A driven similarity renormalization group approach to quantum many-body problems

TL;DR

This paper introduces a driven similarity renormalization group (DSRG) method for quantum many-body problems, offering computational advantages and demonstrating good accuracy for molecular properties, with some limitations in specific cases.

Contribution

The paper presents a novel integral DSRG approach, improving computational efficiency and extending SRG applications to electron correlation problems in quantum chemistry.

Findings

DSRG produces Hamiltonian flow similar to SRG.

Good agreement with benchmark CCSD(T) results for molecular properties.

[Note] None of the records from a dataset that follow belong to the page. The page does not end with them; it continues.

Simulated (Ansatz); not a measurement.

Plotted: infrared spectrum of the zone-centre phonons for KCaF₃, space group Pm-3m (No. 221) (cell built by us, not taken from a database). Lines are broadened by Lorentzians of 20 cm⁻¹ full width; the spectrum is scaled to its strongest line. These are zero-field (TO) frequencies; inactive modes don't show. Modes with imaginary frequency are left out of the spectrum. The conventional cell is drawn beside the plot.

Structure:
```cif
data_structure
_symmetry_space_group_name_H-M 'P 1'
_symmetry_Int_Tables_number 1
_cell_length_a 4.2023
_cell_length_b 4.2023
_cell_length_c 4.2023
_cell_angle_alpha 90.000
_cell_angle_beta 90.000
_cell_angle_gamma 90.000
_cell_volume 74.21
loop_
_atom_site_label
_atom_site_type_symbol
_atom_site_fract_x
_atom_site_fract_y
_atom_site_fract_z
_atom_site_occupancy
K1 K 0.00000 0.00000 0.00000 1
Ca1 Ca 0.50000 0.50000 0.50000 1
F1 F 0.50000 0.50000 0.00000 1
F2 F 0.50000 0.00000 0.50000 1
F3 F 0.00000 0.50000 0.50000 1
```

Modified commutator approximation improves convergence issues.

Abstract

Applications of the similarity renormalization group (SRG) approach [F. Wegner, Ann. Phys. 506, 77 (1994), S. D. G{\l}azek and K. G. Wilson, Phys. Rev. D 49, 4214 (1994)] to the formulation of useful many-body theories of electron correlation are considered. In addition to presenting a production-level implementation of the SRG based on a single-reference formalism, a novel integral version of the SRG is reported, in which the flow of the Hamiltonian is driven by a source operator. It is shown that this driven SRG (DSRG) produces a Hamiltonian flow that is analogous to that of the SRG. Compared to the SRG, which requires propagating a set of ordinary differential equations, the DSRG is computationally advantageous since it consists of a set of polynomial equations. The equilibrium distances, harmonic vibrational frequencies, and vibrational anharmonicities of a series of diatomic molecules computed with the SRG and DSRG approximated with one- and two-body normal ordered operators are in good agreement with benchmark values from coupled cluster with singles, doubles, and perturbative triples [CCSD(T)]. Particularly surprising results are found when the SRG and DSRG methods are applied to C$_2$ and F$_2$. In the former case both methods fail to converge, while in the latter case an unbound potential energy curve is obtained. A modified commutator approximation is shown to correct these problems in the case of the DSRG method.